Become the woman of whom you dream, President Gordon B. Hinckley told the young women of the Church March 24.
Speaking in the Conference Center on a warm spring evening, President Hinckley said: "In your youth you speak of the future, and it is bright with promise. You speak of hope and faith and achievement. You speak of goodness and love and peace. You speak of a better world than we have ever known.
"You are creatures of divinity, for you are daughters of the Almighty. Limitless is your potential. Magnificent is your future, if you will take control of it. Do not let your lives drift in a fruitless and worthless manner."
This was the first time the Young Women general meeting, which was telecast throughout most of the world over the Church satellite system, has been held in the Conference Center, which was dedicated last October conference by President Hinckley. Thousands of young women filled the auditorium, and their voices joined in reciting the Young Women Theme and Values.
Seated on the stand, along with President Hinckley, were President Thomas S. Monson, first counselor in the First Presidency; President James E. Faust, second counselor in the First Presidency; Elders M. Russell Ballard and Richard G. Scott of the Quorum of the Twelve; and Elder Marlin K. Jensen of the Presidency of the Seventy. Also speaking during the meeting were Young Women General President Margaret D. Nadauld and her counselors, Carol B. Thomas and Sharon G. Larsen. (Please see page X for excerpts of their addresses.) Sister Nadauld conducted the meeting.
In his remarks, President Hinckley related looking through his high school yearbook recently and noting the lives of two young women he knew. One was beautiful and a charmer. "Life for her could be summed up in one short word fun. She married a boy of her own kind. Alcohol took possession of her life. She was a slave to it. Her body succumbed to its treacherous grip. Sadly, her life faded without achievement."
The Church president then recounted the life of another girl, not particularly beautiful but wholesome. "She also knew how to have fun, but knew when to stop and put her mind on other things."
This young woman married a boy also from the school after they graduated from a university. He went on to graduate school and she reared their children. They scrimped and worked hard. President Hinckley said he met them again a few years ago on a plane flight. "I learned that they had been active in the Church, serving in whatever capacity they were asked to serve. By every measure, they were successful. She had become the woman of whom she had dreamed."
President Hinckley said he was, thus, anxious to say something that would help the young women of today become the women of whom they dream. "As a starter, there must be cleanliness, for immorality will blight your life and leave a scar that will never entirely leave you. There must be purpose. There can be fun, yes. But there must be recognition of the fact that life is serious, that the risks are great, but that you can overcome them if you will discipline yourselves and seek the unfailing strength of the Lord."

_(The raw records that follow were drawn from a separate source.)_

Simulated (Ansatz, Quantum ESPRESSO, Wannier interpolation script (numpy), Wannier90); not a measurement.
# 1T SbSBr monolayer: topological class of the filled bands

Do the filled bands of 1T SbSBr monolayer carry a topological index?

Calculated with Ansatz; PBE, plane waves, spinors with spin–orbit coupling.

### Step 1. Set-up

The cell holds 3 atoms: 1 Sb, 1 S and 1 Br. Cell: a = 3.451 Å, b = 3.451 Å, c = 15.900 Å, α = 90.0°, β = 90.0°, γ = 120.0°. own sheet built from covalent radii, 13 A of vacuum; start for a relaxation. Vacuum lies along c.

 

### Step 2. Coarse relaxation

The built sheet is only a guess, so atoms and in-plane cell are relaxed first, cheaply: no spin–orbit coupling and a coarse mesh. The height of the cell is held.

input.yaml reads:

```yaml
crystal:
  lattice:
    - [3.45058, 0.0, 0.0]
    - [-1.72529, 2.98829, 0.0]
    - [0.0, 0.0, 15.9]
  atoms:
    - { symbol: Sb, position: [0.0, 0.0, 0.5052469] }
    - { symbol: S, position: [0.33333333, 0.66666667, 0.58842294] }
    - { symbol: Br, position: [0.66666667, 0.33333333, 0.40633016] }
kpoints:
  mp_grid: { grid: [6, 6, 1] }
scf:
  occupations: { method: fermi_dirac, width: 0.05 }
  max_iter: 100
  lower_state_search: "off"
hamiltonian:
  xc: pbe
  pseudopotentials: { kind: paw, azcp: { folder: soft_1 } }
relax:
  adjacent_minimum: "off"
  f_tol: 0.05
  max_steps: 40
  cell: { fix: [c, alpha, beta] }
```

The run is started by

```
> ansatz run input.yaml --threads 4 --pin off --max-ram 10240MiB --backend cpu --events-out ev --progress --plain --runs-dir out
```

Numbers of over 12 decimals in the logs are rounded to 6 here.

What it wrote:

He assured them, however, that if a mistake has been made all is not lost. They can be forgiven and live a life fully acceptable unto the Lord. "But there will be scars that will remain. The best way, the only way for you, is to avoid any entrapment with evil.
"There is nothing in all this world as magnificent as virtue. You young women spend a lot of time thinking of the boys. You can have a good time with them, but never overstep the line of virtue. Most of you will marry and your marriage will be much the happier for your earlier restraint. You will be worthy to go to the House of the Lord."
President Hinckley counseled the young women to "find purpose in your life. Choose the things you would like to do and educate yourselves to be effective in their pursuit. You are hopeful that you will marry and that all will be taken care of. In this day and time, a girl needs an education. She needs the means by which to earn a living should she find herself in a situation where it becomes necessary to do so.
"You can include in the dream of the woman you would like to be a picture of one qualified to serve society and make a significant contribution to the world of which she will be a part.
"For you, the sky is the limit, my dear young friends. You can be excellent in every way. You can be first-class. Respect yourself. Do not feel sorry for yourself. Do not dwell on unkind things others may say about you. Particularly, pay no attention to what some boy might say to demean you. He is no better than you. In fact, he has already belittled himself by his actions. Polish and refine whatever talents the Lord has given you. Love life and look for its opportunities, and forever be loyal to the Church."
The Church president urged those listening: "Never forget that you came to earth as a child of the divine Father, with something of divinity in your very makeup. The Lord did not send you here to fail. He did not give you life to waste it. He bestowed upon you the gift of mortality that you might gain experience, positive, wonderful, purposeful experience that will lead to life eternal. He has given you this glorious Church, His Church, to guide you and direct you, to give you opportunity for growth and experience, to teach you and lead you and encourage you, to bless you with eternal marriage, to seal upon you a covenant between you and Him that will make of you His chosen daughter, one upon whom He may look with love and with a desire to help.
"Of course there will be problems along the way. There will be difficulties to overcome. But they will not last forever. Look to the positive. Count your blessings. Know that He is watching over you, that He hears your prayers and will answer them, that He loves you and will make that love manifest."
Music for the evening was offered by a choir of young women from the Logan, Utah, area, with Claudia Bigler directing and Linda Margetts accompanying. The invocation was offered by Tosy Phachomphon, a young woman from the Salt Lake University 1st Stake; the benediction was given by Emily Foss of the Salt Lake Mount Olympus Stake.